Here's an example of what you could think you might have to do:

multi-returner: func [
    return: [integer!]
    extra: [integer!]
][
    extra: 20  ; by this point, variable passed as /EXTRA hidden
    return 10  ; stowed /EXTRA variable written back using EXTRA's 20 value
]

wrapper: enclose :multi-returner func [f [frame!]] [
    let extra-var: f.extra  ; capture var before call via DO moves it aside
    result: do f  ; callee proxies input variable during RETURN
    set extra-var (get extra-var) + 1  ; get new written value and update it 
    return result + 1
]

>> [a b]: wrapper
== 11

>> a
== 11

>> b
== 21

The situation was actually even worse than that. All the complex logic for filling proxy slots with variable WORD!s was done during the frame building. e.g. extra-var wasn't the hypothetical "parameter passed to extra before it got shifted into a hidden variable slot by FUNC", it was already the unset slot to be filled by the callee. And the actual variable name was private, known only to the enclosed function.

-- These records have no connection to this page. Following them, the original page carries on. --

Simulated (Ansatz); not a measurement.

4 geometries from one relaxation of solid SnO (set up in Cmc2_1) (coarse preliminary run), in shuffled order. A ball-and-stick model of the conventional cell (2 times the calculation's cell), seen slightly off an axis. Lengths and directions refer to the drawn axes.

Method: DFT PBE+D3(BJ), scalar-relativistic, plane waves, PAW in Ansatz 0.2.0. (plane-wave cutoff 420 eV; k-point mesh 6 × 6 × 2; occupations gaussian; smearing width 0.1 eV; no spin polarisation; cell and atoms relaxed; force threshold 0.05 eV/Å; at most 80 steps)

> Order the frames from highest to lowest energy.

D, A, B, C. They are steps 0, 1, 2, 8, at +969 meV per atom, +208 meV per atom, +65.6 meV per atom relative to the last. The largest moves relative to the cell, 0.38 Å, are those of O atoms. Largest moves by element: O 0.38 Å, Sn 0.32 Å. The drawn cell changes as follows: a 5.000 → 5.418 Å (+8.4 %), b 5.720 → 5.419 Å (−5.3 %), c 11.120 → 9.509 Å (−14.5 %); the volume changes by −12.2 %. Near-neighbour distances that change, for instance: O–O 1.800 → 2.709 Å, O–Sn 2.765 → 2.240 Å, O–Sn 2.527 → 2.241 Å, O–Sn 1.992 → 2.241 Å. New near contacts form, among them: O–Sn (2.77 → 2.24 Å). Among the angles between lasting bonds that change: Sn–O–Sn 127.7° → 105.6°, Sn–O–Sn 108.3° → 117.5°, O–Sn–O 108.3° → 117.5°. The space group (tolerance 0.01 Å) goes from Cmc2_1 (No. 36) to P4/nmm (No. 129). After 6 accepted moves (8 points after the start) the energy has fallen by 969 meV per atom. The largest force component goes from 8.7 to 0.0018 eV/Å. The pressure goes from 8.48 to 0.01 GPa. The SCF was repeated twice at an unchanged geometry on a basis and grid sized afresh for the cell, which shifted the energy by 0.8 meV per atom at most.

And it's worse than that if you want to preserve the ability to have behavior depending on how many inputs are requested, because there may be no variable at all... or an "opt in for the feature without a variable" placeholder. Correct code would be much more convoluted, if meaningful code could be written at all.

The headaches go deeper. Copying a frame and running it multiple times introduced semantic and ordering problems about the writing of these additional outputs!

Simply Put: Variable Names As Inputs Make Poor Outputs

All of this pointed to the inconvenient truth:

Implementing a function's conceptual outputs by passing named variables as input that are imperatively written during the function's body--anywhere, even at the end--is something that will break composition.

It's also horrible for atomicity, because a SET of an output variable may happen but then there's an error which occurs before the final return result can be produced... so any multi-return function working in this way is either broken or bearing an undue burden to do its own "transaction management", which is to say probably also broken.

Of course we knew this. But to get the desired effects (single return unless you use a SET-BLOCK!), there's no other choice, right?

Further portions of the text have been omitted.